MELÉNDEZ, Luis
(b. 1716, Napoli, d. 1780, Madrid)

Still-Life with Oranges and Walnuts

1772
Oil on canvas, 61 x 81 cm
National Gallery, London

Judged the most talented student in the Spanish Royal Academy in 1745, Meléndez was expelled in 1748 as a result of a public dispute between the Academy and his father, also a painter. The expulsion prevented the artist from receiving commissions for altarpieces or large narrative pictures. In the last twenty years of his life he executed a hundred or so still lifes, for which he has now become famous. Although nearly half were first recorded in the Spanish royal residence at Aranjuez, they may not have been commissioned by the king directly from the painter, who died in poverty.

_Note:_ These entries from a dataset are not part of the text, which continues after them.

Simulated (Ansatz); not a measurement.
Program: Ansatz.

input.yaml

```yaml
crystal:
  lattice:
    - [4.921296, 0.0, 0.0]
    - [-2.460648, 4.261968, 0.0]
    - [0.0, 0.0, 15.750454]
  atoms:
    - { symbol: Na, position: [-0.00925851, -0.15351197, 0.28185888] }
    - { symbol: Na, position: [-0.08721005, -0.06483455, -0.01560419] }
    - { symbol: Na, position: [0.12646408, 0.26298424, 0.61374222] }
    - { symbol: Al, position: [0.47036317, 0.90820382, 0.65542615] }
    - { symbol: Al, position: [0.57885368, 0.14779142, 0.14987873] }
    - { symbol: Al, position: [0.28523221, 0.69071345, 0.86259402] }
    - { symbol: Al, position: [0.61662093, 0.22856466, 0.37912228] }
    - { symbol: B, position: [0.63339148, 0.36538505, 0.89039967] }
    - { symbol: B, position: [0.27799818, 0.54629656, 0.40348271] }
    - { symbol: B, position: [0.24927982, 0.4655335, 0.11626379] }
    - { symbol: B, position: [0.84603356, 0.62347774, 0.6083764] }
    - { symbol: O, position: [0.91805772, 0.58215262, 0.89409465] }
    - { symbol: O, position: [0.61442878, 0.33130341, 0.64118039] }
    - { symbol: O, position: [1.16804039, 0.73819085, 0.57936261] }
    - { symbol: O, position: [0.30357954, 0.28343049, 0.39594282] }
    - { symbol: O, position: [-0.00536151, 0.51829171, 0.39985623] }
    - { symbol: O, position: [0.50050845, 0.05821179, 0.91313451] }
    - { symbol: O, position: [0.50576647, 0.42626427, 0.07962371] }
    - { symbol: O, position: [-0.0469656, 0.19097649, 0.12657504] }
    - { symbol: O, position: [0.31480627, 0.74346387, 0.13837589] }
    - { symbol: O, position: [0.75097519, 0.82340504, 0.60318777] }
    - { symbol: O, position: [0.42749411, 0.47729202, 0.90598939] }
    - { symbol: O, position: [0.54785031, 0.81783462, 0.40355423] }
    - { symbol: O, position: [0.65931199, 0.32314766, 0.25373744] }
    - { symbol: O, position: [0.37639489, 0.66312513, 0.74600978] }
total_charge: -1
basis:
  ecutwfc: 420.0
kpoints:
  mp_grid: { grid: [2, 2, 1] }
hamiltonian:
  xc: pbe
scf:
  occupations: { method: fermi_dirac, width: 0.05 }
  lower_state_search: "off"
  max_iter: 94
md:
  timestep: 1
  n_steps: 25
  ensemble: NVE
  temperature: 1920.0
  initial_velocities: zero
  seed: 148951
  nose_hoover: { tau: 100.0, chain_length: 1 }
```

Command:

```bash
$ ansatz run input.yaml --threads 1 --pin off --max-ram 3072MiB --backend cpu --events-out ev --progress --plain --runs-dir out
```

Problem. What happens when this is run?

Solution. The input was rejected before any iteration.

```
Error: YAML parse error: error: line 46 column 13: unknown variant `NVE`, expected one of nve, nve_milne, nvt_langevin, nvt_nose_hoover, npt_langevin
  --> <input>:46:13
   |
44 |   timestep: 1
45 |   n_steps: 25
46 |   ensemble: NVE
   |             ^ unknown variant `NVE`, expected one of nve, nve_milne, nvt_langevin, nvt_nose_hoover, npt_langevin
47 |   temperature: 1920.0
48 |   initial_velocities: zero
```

This picture is one of a group of the artist's largest and finest works, perhaps made in connection with his second petition to the king to become court painter. Like most of Meléndez's still lifes, it focuses attention simultaneously on the geometrical forms of the homely and characteristically Spanish objects depicted - oranges, walnuts, a melon, wooden sweet boxes and barrel, terracotta jugs - and on their surface texture, and both shape and texture are revealed through the strong light falling from the upper left of the painting. The colours are restricted to black, white and a range of earth tones, relieved only by the brilliant orange. The spectator's viewpoint, so close to the picture surface, is located just above the smaller of the two jugs. Only the cracked walnuts allow us a glimpse of their edible flesh, among the unpeeled fruit and the sealed containers of sweetmeats, olives and oil, tantalisingly displayed humble products of Spanish soil and industry, ennobled by the artist's brush.